What Do You Bring to the Table?
Photo: scottbroomephotography
An exercise in missing the point entirely
There’s a phrase that's floating around modern dating culture like a buzzword, sticky from overuse, covered in dust and fruit flies: “What do you bring to the table?”
You’ll see it in dating app bios. In the man-o-sphere. In TikToks with split-screen debates. In comments sections that turn into some sort of gender-on-gender battleground. It’s framed like a question of standards, of self-worth, of not “settling” for less.
And maybe that’s what it means to say.
It's trying to assert the notion that neither side is willing to settle anymore because they've done so much work on themselves and have risen to such a high standard that they've earned the right to be choosy in a way that previous generations just wouldn't understand.
But if we scratch beneath the surface, I think it’s revealing something else entirely.
The phrase likely originated in the world of business and negotiation, where “bringing something to the table” meant having something of value to contribute or negotiate with. Skills. Resources. Leverage. It's entirely transactional. Strategic. Competitive.
But somewhere along the line, this language jumped out of the briefcase and made its way into our relationships.

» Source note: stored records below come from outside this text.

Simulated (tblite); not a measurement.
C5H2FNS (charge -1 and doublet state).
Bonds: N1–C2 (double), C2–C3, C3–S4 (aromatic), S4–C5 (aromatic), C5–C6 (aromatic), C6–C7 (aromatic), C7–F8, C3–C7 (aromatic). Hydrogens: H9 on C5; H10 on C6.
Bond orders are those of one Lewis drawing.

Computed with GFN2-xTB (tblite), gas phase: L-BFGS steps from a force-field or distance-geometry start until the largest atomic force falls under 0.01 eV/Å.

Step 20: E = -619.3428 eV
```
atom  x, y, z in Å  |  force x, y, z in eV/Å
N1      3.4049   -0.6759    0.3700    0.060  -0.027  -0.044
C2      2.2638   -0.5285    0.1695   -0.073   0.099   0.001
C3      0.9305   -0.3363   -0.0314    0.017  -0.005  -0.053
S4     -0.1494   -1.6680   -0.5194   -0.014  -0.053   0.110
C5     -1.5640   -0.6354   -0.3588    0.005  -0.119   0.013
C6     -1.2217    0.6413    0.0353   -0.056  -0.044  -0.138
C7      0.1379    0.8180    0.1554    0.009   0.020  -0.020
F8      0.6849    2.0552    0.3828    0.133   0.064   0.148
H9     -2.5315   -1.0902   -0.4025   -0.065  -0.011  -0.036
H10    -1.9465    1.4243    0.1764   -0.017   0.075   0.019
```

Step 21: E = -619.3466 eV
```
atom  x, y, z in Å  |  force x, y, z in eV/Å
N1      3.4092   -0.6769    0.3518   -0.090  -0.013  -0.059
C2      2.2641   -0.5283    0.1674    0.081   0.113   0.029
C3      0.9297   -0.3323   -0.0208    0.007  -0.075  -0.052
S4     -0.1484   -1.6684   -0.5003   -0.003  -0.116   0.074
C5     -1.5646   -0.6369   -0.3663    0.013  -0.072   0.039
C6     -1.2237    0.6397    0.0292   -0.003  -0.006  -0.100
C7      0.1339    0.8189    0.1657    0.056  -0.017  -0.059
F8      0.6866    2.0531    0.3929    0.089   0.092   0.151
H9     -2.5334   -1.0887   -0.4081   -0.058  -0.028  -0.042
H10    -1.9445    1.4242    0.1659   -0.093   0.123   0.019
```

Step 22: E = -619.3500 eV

And maybe that’s the first red flag. 🚩
Because when we talk about romantic love—real love, the type of deep partnership so many people claim to be looking for—as though it’s a business deal, we start to forget that people are… you know… people.
Not products. Not things. Not something to be negotiated or contracted out. They aren’t bullet-pointed resumes or curated brands. They’re not “assets” to acquire or roles to fill. They’re living, changing, complicated and contradictory physical and spiritual beings.
So, in the context of modern dating, when someone asks, “What do you bring to the table?” they’re usually not asking about compatibility, shared vision, or emotional capacity. They're not looking for a bond based on a deep emotional, intellectual, and spiritual connection. They're not trying to feel into your soul and see if they can find a place of solace there.
They’re asking for proof of worth.
They’re asking you to pitch the skills you're willing to offer up to them in what can only be a blatantly transactional relationship. Tit for tat. Quid pro quo. What's your credit score? Do you have any assets that will enrich my life in some way? You do the laundry, the dishes, and all the cooking, and I promise not to cheat on you?
Sounds horrifying.
The question itself is a red flag and speaks volumes about the person asking it. 🚩 🚩 🚩
We've forgotten somehow that love isn’t about comparison charts or checklists. It’s not about “what you bring” to each other—at least not in that rigid, capitalistic sense. It’s about what you can build together. The table isn’t a static thing you show up to with your glittering offerings; it’s something you claim and carve out of life and paint and repair together over time. It’s mismatched chairs and secondhand dishes and dinner that you maybe burned a little. It’s shared stories. It’s presence.
Yes, we all need boundaries. Yes, we all deserve reciprocity. But the way this phrase gets used? It’s often a way to mask fear, control, or ego. It centers lack. It reduces people to performance.
And in a time when so many of us are craving real connection—messy, flawed, vulnerable connection—I think it’s worth asking better questions.
Not “What do you bring to the table?”
But What kind of table do we want to sit at together? What are we hungry for? What are we willing to share? What kind of life could we build together? What would it feel like when we just allow each other to be?
Marriage rates are dropping because marriage isn’t the contractual necessity it once was. Women have the freedom to support themselves, and that means many of them are choosing to opt out of the arrangement entirely. And that’s a great thing. The world has changed for the better in that respect, it’s time that the discourse around heterosexual marriage and relationships changes along with it.